Americans Cope With Memory of Sept 11.

(U-WIRE) NEW BRUNSWICK, N.J. — “We will never forget” — a phrase often used to remember the events of Sept. 11, 2001 — can still be seen in some storefront windows in New York City, although it is not as common as it once was immediately after of the attacks. The memory of that day, however, still lingers in the minds of many.
This year marks the five-year anniversary of the Sept. 11 attacks, when four commercial airplanes were hijacked and crashed into the World Trade Center, the Pentagon and a field in Pennsylvania. Since the events of that Tuesday morning, the United States has not been the same.

According to The New York Times, in a New York Times/CBS poll, “69 percent of New Yorkers polled said that they are still ‘very concerned’ about another attack on the area where they live.” Also, “New Yorkers are more fearful and more likely to think about 9/11 every day than other Americans.”

In response to the attacks, the U.S. Department of Homeland Security was created to protect United States territory from terrorist attacks and respond to natural disasters. A color-coded alert system was also created to inform American citizens of levels of security and safety in their area.

According to Angus Gillespie, a Rutgers University professor of American studies and author of “Twin Towers: The Life of New York City’s World Trade Center,” it is difficult to remain on a state of alert. Gillespie said Americans quickly became wary of the lack of information passed on to them from the government and the ambiguous color codes to identify levels of safety.

“And so there was a certain amount of fatigue that set in,” Gillespie said. “How alert can you be, and what are we supposed to do?”

The New York Times/CBS poll recorded the habits of Americans after Sept 11.

“Nearly a third of New Yorkers said that they had not gone back to pre-Sept. 11 routines, [while other Americans had] and that they were still dealing with changes caused by the attacks,” the poll said.

“I think 9/11 will always be a day — an event — that always gets an emotional reaction,” said Ingrid Reed, policy analyst and director of the New Jersey Project at the Eagleton Institute of Politics. “I think it is a sense of vulnerability, at a time when we were really seen as the leader of the global economy.”

Before Sept. 11, Americans were only used to seeing terrorism plots and attacks of violence occur more frequently in other countries. However, after the attacks, “terrorism” became a household name, and citizens tried adjusting to living on edge and alert.

“I think it’s going to take quite a while for Americans to adjust to the new global situation,” Gillespie said. “Israelis, for example, have been living with this for a long time, and it’s very unpleasant, but it’s the world we live in.”

Reed agreed with Gillespie’s assessment of Americans’ ability to adapt.

“We are still very capable of being shocked at violence,” Reed said. “We haven’t had it in our own country, but we’ve seen it in other countries; we see it repeatedly in Iraq or in other parts of the world.”

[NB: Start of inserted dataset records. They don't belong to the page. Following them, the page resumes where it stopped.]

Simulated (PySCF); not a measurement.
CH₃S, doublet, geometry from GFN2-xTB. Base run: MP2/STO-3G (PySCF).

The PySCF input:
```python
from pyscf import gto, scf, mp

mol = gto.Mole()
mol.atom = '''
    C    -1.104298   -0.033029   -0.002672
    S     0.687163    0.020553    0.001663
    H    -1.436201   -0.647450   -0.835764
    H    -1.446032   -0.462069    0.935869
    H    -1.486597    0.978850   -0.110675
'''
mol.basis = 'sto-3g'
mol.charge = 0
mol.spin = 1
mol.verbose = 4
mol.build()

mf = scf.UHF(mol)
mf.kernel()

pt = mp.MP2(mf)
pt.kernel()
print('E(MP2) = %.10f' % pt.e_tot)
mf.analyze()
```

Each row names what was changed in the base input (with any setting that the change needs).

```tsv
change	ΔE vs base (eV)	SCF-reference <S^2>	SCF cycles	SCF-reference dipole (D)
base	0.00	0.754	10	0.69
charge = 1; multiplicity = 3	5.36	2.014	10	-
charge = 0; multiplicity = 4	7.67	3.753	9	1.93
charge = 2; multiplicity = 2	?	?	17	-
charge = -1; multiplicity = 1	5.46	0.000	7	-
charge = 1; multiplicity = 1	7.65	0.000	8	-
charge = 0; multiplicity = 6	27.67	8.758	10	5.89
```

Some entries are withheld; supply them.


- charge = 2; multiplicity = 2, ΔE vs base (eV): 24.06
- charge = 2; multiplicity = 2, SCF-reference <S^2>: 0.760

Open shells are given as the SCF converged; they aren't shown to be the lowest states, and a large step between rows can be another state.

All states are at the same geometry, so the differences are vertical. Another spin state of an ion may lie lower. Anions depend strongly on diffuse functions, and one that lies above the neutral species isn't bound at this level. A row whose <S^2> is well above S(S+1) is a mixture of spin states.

The lack of information given to citizens about the Sept. 11 plot and the discoveries made by the 9/11 Commission Report have given rise to distrust of the government, Reed said.

“It’s a question of ‘When will we be able to trust again?'” Reed said. “To trust government to be able to be honest, to be competent and to be honest with us about the threat. The many unknowns about 9/11 are still great even though the 9/11 Commission certainly laid it out. We haven’t really accepted a lot of the realities they presented or the recommendations.”

Gillespie said there is a great deal of room of improvement for national security.

“We have a considerable way to go to bring things up to a minimum level of security,” Gillespie said.

What concerns Gillespie is the measure of protection and security when it comes to importing cargo through seaports, transporting chemicals through railways and maintaining chemical factories.
“Very little has been done with that, and that’s a major potential threat,” Gillespie said.

Whether or not the government has been more honest with its citizens or has implemented effective ways of gathering intelligence on terror plots since Sept. 11 — such as wire-tapping — Americans have changed their outlook on the future of national security.

“What I think is we have become is more fatalistic and more accepting of the kinds of constraints on us,” Reed said.
After the shock of Sept. 11 wore off, Americans soon came to realize that it may not be possible to always know who the enemy is, and the United States cannot always be in charge of its own destiny, she said.

Regardless of faith in the government to protect us or lack thereof, people will still feel grief and sorrow today.
Lee Clarke, associate professor of sociology and expert on disasters, crisis and organization, said he believes distress caused by Sept. 11 will be subdued.

“The pain and the grief will still be there, but they will be muted and expressed in different ways. After all, you can’t live on the edge of a razorblade,” Clarke said.

Clarke said he believes that the tone of the day will be “respectful and appropriately mournful” but emphasizes that as time passes, grief changes form, and people must get on with their lives.

“There’s forgetting to some degree, because you can’t live in that moment, Clarke said. “You can’t let it take over your life. The community has to get back to business — the business of living.”